Blood and water cannot flow together, says Prime Minister, even as he rules out stopping water to Pakistan.
At a high level meeting he chaired, Modi ruled out scrapping the 1960 agreement with Pakistan, but decided that India would henceforth use a greater share of the water from the river. Currently, India lets more than 80 percent of the Indus river to flow into Pakistan. The invisible elephant in the room: China.
At the meeting, the Prime Minister called, however, for a more aggressive strategy saying, "blood and water cannot flow together".
India is expected to put in place a more aggressive strategy, which would include using more of the waters from three of the six rivers in the region that supply water to Pakistan. This strategy is aimed at putting pressure on Pakistan to mend its terrorist ways.
India has also reportedly decided to suspend Indus water commission talks. The government also wants to revive the suspend Tulbul navigation project. The Prime Minister asked for dams under construction in Jammu and Kashmir to be expedited.

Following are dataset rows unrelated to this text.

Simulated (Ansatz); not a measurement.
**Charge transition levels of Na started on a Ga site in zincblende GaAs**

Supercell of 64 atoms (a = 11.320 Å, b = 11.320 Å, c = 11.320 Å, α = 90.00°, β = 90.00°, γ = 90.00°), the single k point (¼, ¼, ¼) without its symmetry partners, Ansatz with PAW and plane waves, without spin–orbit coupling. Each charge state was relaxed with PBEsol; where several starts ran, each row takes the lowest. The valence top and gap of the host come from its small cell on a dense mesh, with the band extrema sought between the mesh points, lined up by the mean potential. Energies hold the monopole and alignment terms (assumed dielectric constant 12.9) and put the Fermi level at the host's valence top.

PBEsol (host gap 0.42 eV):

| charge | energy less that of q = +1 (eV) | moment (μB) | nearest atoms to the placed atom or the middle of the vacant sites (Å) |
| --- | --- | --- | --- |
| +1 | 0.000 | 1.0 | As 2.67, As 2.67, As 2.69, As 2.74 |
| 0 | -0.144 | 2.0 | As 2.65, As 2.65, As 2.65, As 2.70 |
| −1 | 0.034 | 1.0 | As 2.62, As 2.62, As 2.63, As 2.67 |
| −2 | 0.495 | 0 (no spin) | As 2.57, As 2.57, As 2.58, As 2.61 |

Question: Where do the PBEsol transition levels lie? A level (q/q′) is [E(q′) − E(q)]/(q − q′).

The Indus Water Treaty was signed on September 19, 1960. The treaty deals with the rivers Ravi, Beas, Sutlej and their tributaries and the three western rivers Indus, Jhelum and Chenab and their tributaries.
India is obligated to let 80 per cent of the water from the Western rivers to flow into Pakistan.
Earlier today, in the Supreme Court, a petition was filed by advocate M. Sharma seeking to declare the treaty as unconstitutional. The Bench asked the petitioner why he had decided to challenge a treaty that was signed nearly 60 years ago.
At the meeting, in which National Security Adviser Ajit Doval, Foreign Secretary S. Jaishankar, Water Resources Secretary Shashi Shekhar and other senior officials were present, the China factor, too, was debated.
In the Brahmaputra, China is the upper riparian state. It could stop the flow of water from the Brahmaputra into the North Eastern states, some officials are said to have cautioned.